The memo goes on to review perceived defects in the FEIS's treatment of the clearance issue, and states that that document, which runs to about 932 megabytes, might need supplementation. Finally, the memo expresses “some concern” that “your FEIS” cites USDOT permitting authority for the bridge when “authority currently resides with the Secretary of the Department of Homeland Security,” which includes the Coast Guard.

Dana Goward, the Coast Guard's director of marine transportation systems, told Crosscut that the CRC was at this point getting plenty of help from federal administrators in sorting the situation out. “You can't expect the folks on the project staff to know everything,” he said.

The CRC's options are fairly limited. Drawbridges such as those on the existing twin three-lane spans, opened in 1917 and 1958, are out of the question in this era of harried commuters and just-in-time freight deliveries. Raising the deck to the desired 125 feet would add $150 million to the $3.1 billion price tag.

Moreover, in sorting out the height problem, engineers will be “threading a needle,” in Pressentin's words. While the Coast Guard is calling for a higher clearance, the Federal Aviation Administration will not allow the bridge-builders to go much higher, in view of flights in and out of two nearby airports.

Complicating the matter further is the possible need to scale down the project in any event. As of January 31, the project had chewed through $144 million of its $3.1 billion budget without sinking a single piling, and disgruntlement is rising apace with the accruing bills. The fiscal pressures led the CRC to present an alternative plan at an Oregon Legislature hearing in January. The bargain version would scale back I-5 interchange upgrades in the five-mile-long project corridor, saving $650 million. Spokeswoman Patricia McCaig told the hearing the CRC was prepared to accept fiscal realities.

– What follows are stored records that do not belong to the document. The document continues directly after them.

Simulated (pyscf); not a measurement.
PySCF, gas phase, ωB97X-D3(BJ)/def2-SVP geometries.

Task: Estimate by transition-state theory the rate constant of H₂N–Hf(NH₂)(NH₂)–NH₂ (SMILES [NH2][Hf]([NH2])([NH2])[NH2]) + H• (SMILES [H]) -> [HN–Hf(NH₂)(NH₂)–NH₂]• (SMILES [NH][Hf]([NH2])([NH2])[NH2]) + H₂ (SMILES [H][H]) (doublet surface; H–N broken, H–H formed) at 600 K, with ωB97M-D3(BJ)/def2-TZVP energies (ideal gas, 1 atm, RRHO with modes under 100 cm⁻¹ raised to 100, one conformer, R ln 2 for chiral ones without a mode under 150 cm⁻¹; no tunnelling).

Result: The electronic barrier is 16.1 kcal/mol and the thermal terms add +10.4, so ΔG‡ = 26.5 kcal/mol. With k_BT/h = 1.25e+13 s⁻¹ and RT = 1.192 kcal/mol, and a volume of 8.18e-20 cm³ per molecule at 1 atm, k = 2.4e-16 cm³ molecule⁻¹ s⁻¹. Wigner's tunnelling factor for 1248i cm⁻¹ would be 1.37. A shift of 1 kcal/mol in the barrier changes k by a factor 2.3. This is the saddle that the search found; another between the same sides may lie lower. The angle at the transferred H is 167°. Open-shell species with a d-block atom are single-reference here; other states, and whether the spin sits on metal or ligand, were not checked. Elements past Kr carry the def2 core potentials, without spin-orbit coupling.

As the plan stands, Washington and Oregon would each provide $450 million towards the project. Neither legislature has yet approved the appropriation, however. The Federal Transit Administration has committed $850 million, the Federal Highway Administration $400 million.

Tolls would generate the remainder — close to a billion dollars. Governor Chris Gregoire last week signed a bill to give the Washington Transportation Commission the power to levy the tolls in cooperation with the Oregon Transportation Commission, which already had that authority in the Beaver State. Pressentin said tolls could range from one to three dollars for a car, depending on the time of day.

Motorists would have the option of shifting from the I-5 route to the toll-free, parallel I-205 crossing, 6 miles up river, or to transit. That makes the toll predictions dicey. Estimates of diversion from the 520 bridge to the I-90 bridge across Lake Washington are running in the 35-40 percent range, and diversion from Seattle's new SR 99 tunnel, with its $4 peak-hour toll, to toll-free I-5 remains a wild card.

The new crossing would address problems ranging from safety to freight mobility, but there's been no shortage of controversy over the efficacy of such a grandiose solution. Transit backers say it simply gives someone with a weight problem — traffic congestion, that is — a bigger pair of trousers. An Oregon Department of Transportation website page, apparently from the mid-2000s, states that “with ongoing preservation, the [twin I-5] bridges can serve the public for another 60 years.”

“We don't think it's going to get built,” Jim Howell of the Association of Oregon Rail and Transit Advocates (AORTA) told Crosscut. “Where's the money coming from to build it? It's losing credibility very fast.”

While primarily a highway project, the undertaking hinges on a light-rail component which many in Vancouver do not want, since they would be taxed to subsidize the service once built. The CRC's backers only included the Portland-Vancouver light-rail extension, Howell said, to gain entree to the FTA and its key $900 million in funding. Pressentin countered that the CRC had reviewed 70 different ideas on how to configure the project. Out of an open review process, she said, project managers developed the current scenario, light rail included, as the “locally preferred alternative” — the term used by the feds minding the piggy bank.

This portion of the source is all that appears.